The river curves away to the west—a long detour for me, so I leave it, and walk through a partially dried out bog. I step from one clump of tussock to another, while sometimes sinking into soft mud that releases a gush of bubbles as I sink, thigh deep, into it. Eventually the Taieri curves back around to me, and I walk the last few hundred meters beside it through areas dotted with yellow flowers, and sometimes through chest-high grasses heavy with mauve seed-heads, releasing a haze of pollen as I go. Close to the bridge I move through a section in which native grasses have been planted as part of the Tiaki Maniototo Project, which was established by the catchment group Upper Taieri Wai to support biodiversity, ecosystems and freshwater quality. These are people who care about the river and this important wetland.

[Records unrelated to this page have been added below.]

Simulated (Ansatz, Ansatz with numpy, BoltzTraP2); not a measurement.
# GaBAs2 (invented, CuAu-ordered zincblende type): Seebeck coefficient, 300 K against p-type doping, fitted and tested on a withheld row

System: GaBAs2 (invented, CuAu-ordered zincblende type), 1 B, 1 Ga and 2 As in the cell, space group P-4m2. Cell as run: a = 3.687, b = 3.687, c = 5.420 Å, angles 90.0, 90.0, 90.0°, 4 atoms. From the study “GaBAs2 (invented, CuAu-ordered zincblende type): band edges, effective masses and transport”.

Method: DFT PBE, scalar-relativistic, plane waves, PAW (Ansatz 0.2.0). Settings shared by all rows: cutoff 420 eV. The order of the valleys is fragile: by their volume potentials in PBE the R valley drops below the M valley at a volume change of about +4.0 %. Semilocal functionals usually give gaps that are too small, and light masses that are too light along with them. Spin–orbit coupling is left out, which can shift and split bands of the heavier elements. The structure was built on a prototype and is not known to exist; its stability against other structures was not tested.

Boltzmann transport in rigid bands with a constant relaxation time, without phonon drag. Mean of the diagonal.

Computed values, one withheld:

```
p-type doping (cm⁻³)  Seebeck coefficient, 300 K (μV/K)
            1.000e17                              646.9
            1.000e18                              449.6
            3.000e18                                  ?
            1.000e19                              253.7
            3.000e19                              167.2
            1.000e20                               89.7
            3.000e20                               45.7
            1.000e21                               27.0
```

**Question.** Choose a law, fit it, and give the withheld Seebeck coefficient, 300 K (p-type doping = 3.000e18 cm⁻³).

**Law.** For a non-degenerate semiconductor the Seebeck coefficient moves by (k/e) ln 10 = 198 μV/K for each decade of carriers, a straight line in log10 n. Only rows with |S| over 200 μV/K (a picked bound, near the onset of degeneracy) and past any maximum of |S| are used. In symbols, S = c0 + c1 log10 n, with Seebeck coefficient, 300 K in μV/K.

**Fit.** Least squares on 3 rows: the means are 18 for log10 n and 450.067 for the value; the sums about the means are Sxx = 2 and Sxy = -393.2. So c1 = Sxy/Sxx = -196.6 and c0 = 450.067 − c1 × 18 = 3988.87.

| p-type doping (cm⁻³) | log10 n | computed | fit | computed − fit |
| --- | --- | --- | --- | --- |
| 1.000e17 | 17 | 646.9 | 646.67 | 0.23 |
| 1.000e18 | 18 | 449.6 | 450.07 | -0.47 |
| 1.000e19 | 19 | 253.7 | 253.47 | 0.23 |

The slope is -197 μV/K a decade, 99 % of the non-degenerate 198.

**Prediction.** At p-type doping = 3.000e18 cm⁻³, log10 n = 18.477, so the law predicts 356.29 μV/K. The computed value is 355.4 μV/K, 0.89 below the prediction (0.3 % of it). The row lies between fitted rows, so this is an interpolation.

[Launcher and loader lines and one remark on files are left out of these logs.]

Perhaps it’s the opaque surface that makes it a mystery. I can usually read rivers like a book, understanding from the eddy lines and surface texture what lies below, but the soul of the Taieri remains hidden in the slow flow. 

It’s progress. What do you do?

I reach the car, tired and breathing hard, but with my mind refreshed by a day in this remarkable landscape. I remove my sodden boots and think about the first time I fished in the area, more than forty years ago. This part of the plain hasn’t changed much since then, but downstream in the Maniototo, much has. There, the once arid valley has turned an emerald green following the advent of a huge dairy farm and the fertiliser and irrigation that came with it. The river paid the price, and I choose not to fish there now. 

In the evening light the land upstream looks like a meadow, but unlike a meadow this is a challenging place to walk. When I’m away from these places I often say how good it is for my balance to be walking over uneven surfaces. I even think that it is good for my brain, receiving and sending so many signals to and from my legs and feet as I walk in these rough places, but when I’m doing it, I rarely think of this upside.

In the west a plume of dust rises behind a tractor working on a paddock, and during the day I saw perhaps half a dozen vehicles on a distant road—but not another person. I like the solitude, and being in a place where my phone isn’t connected to the outside world. The cool evening air that begins to pool in the valley floor will, by morning, likely turn some of the river into shoulder-high mist.

I spend time in these places thinking I’m engaged in the almost subversive pointlessness of catching trout but leave reminded that the fish are like the white pebbles left on the ground by Hansel in the fairy tale— shiny things lighting a path to another place.

Words and photos: Dougal Rillstone

Postscript:

The Ministry for the Environment gave the Otago Regional Council until July 1, 2025 to implement suitable provisions in its regional plan to manage grazing in this internationally important wetland. While the ORC appears to have made progress with the plan, the current government have directed all councils to delay their draft plan notifications until revised National Environmental Standards have been issued. This is not expected to happen until 2027. New Zealand has less than 10% of its pre-colonisation wetlands remaining.